This is part one of a series that investigates Simon Denny’s Secret Power, the project representing New Zealand at the 56th Venice Biennale. The exhibition addresses the intersection of knowledge and geography in a post-Snowden world, and is split between two sites: the Marco Polo Airport, and the Marciana Library.

There is a family of stone goats in Auckland’s Myers Park. I attended the near-by Jewish school and remember seeing goat horns in the Rabbi’s office. To me, the horns appeared like something primeval (they were in-fact Shofar, ceremonial horns to mark the end of Yom Kippur). Because of the Rabbi’s goat horns, I’d assumed the goats in the park were jewish. The goat’s seemed to be an authentic part of the area, and were presumably rich in meaning to Arthur Myers, the jewish philanthropist who gifted the land.

While on a recent trip to Europe to see family and ‘big culture’, I spent a few hours in Guangzhou Airport. Waiting for my transfer to Heathrow I noticed a series of murals depicting pre-industrial China, and prominent in each, my jewish goats from Myers Park. It turns out that the goats were a gift to Auckland in the 1950s, given when Guangzhou was named our sister city (Auckland has 6 sister cities, and 2 friendship cities).

This anecdote might seem like a strange segue into Simon Denny’s Secret Power, but it caught the sense of mutable experience possible in a global age. Auckland and Guangzhou had perpetrated a bait and switch, in much the same manner that Denny has conflated a library and an airport.
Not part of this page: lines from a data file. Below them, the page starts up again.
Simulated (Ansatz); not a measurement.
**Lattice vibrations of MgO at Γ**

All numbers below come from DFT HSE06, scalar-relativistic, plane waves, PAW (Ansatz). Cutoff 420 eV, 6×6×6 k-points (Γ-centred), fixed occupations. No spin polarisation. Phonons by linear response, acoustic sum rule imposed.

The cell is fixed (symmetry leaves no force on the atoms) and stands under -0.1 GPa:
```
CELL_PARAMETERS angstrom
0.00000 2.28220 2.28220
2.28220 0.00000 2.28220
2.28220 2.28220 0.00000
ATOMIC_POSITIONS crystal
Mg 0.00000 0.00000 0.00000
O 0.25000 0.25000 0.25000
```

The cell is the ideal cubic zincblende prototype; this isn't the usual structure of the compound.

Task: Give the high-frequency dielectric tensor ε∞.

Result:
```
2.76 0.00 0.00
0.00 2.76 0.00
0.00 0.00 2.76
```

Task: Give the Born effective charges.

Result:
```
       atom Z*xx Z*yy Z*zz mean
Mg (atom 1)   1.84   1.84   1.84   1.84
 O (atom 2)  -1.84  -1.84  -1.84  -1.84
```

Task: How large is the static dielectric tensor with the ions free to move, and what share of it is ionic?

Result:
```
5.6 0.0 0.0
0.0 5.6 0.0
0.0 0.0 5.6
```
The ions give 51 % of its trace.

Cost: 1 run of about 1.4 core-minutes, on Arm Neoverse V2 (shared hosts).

The view is grubby as you fly into Venice. Beneath the clouds is a petroleum complex made of steel and concrete. This oil refinery hidden at the top of the Aegean is the first impression of many visitors to the Venetian basin – a swamp renowned for its prettiness, Venice sinks under the weight of expectations.

I was grumpy as I got off the plane, and straight-away complained that Denny had placed part one of Secret Power in the arrivals terminal. In this hurried, jet-lagged space, Denny’s captive audience is at their most irritable and unconscious, and far too busy being corralled like a bovine herd. On the inverse, those in the departure terminal tend to have an excess of time, and plenty of vacant attention. Nevertheless – and despite the fact I only travel with a small carry-on bag – I made my way to Carousel #5 with aesthetic intentions.

Thanks to a near-constant stream of reviews and Denny-profiles from media outlets like the GuardianNew York Times, and the Wall Street Journal, I felt pretty prepared for Denny’s conceptual switcheroo. In fact, the work felt so familiar that visiting the exhibition felt cursory, a benign pilgrimage to Denny, the ‘New Zealand-born, Berlin-based artist’ who had just climbed to 364 on the Artist Ranking Tool – an improvement of 182 on last year’s ranking.

Denny’s carousel was revolving as I approached, and one part of the Titian fresco was spinning around the conveyor belt, providing a slapstick gimmick as it fell in-and-out of sync with the larger composition. It’s a surprisingly simple conceit. Transplanting one architecture for another, Denny takes one of the city’s least desired settings and injects an awkward nostalgia for Venice’s historic centre. The vinyl Titians and Marciana posters are an anachronistic ode to Venice, and a sage tribute to flawed authenticity.

Denny’s plastic claddings – perhaps processed at the near-by oil refinery – ground the first instalment of Secret Power outside the timeless reverie given to Venice. The sinking city under constant maintenance – the Rialto Bridge restoration is brought to you by DIESELTM – Venice has chosen to clad its construction sites in digitally rendered screens that recreate the hidden facades beneath. Even the timeless city is stamped with the imprint of global capitalism; its processes, its materials, and its ideologies. In the midst of these ‘to-scale’ corporate sponsored mockeries, Secret Power reaches a logical conclusion, Titian on the carousel.